Step 3: particle filter

class OrbitalParticleFilter:
    def __init__(self, n_particles: int = 500, process_noise_std: float = 0.5):
        self.n = n_particles
        self.process_noise = process_noise_std
        self.particles = None
        self.weights   = None
        self._last_obs = None

    def initialize(self, prior_mean: np.ndarray, prior_std: np.ndarray):
        self.particles = prior_mean + np.random.randn(self.n, 6) * prior_std
        self.weights   = np.ones(self.n) / self.n

    def predict(self, dt: float):
        for i in range(self.n):
            self.particles[i] = propagate(self.particles[i], dt, self.process_noise)

    def update(self, observation: np.ndarray):
        self._last_obs = observation
        likelihoods = np.array([
            observation_likelihood(self.particles[i], observation)
            for i in range(self.n)
        ])
        self.weights *= likelihoods
        w_sum = self.weights.sum()
        if w_sum < 1e-300:
            print("WARNING: particle deprivation — reinitializing")
            self._handle_deprivation()
            return
        self.weights /= w_sum
        self._resample()

    def effective_sample_size(self) -> float:
        """ESS = 1 / sum(w_i^2). N = uniform, 1 = collapsed."""
        return 1.0 / np.sum(self.weights**2)

    def _resample(self):
        """Systematic resampling with roughening."""
        cumsum = np.cumsum(self.weights)
        positions = (np.arange(self.n) + np.random.uniform()) / self.n
        indices = np.searchsorted(cumsum, positions)
        self.particles = self.particles[indices].copy()
        self.weights   = np.ones(self.n) / self.n
        self.particles += np.random.randn(*self.particles.shape) * (self.process_noise * 0.1)

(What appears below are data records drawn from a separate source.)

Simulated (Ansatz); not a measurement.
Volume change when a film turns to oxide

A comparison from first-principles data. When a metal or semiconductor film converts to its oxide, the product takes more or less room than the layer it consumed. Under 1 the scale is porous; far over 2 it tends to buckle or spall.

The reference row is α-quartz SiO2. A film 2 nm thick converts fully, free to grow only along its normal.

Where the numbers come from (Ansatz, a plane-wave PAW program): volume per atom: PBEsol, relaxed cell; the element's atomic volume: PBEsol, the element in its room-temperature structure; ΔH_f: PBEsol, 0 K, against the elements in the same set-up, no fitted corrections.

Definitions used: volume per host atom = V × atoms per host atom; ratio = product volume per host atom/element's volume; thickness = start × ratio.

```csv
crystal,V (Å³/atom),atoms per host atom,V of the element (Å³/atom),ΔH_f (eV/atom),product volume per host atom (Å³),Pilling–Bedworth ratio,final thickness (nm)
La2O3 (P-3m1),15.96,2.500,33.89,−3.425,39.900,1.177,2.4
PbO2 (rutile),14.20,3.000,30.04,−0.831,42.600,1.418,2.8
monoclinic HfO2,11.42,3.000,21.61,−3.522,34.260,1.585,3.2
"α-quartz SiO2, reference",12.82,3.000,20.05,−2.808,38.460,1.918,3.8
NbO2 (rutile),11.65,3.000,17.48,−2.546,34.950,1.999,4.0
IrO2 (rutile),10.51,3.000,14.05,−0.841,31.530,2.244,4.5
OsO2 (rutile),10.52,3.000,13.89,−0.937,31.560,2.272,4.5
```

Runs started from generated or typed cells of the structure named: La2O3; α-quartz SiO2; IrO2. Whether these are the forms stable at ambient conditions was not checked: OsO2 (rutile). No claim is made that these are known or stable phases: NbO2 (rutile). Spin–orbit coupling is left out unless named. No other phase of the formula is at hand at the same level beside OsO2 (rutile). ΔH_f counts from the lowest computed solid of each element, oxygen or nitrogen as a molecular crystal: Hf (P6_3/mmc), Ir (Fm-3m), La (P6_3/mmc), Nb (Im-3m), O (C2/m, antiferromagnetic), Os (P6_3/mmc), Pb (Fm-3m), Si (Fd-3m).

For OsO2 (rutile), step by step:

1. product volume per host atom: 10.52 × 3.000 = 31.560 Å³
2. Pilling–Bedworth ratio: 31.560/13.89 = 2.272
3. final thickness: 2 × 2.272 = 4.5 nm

    def _handle_deprivation(self):
        """Inject fresh particles around the highest-likelihood region."""
        liks = np.array([
            observation_likelihood(self.particles[i], self._last_obs)
            for i in range(self.n)
        ])
        center = self.particles[np.argmax(liks)]
        self.particles = center + np.random.randn(self.n, 6) * np.array([1e4, 1e4, 1e4, 1, 1, 1])
        self.weights   = np.ones(self.n) / self.n

    def mean_estimate(self) -> np.ndarray:
        return (self.weights[:, None] * self.particles).sum(axis=0)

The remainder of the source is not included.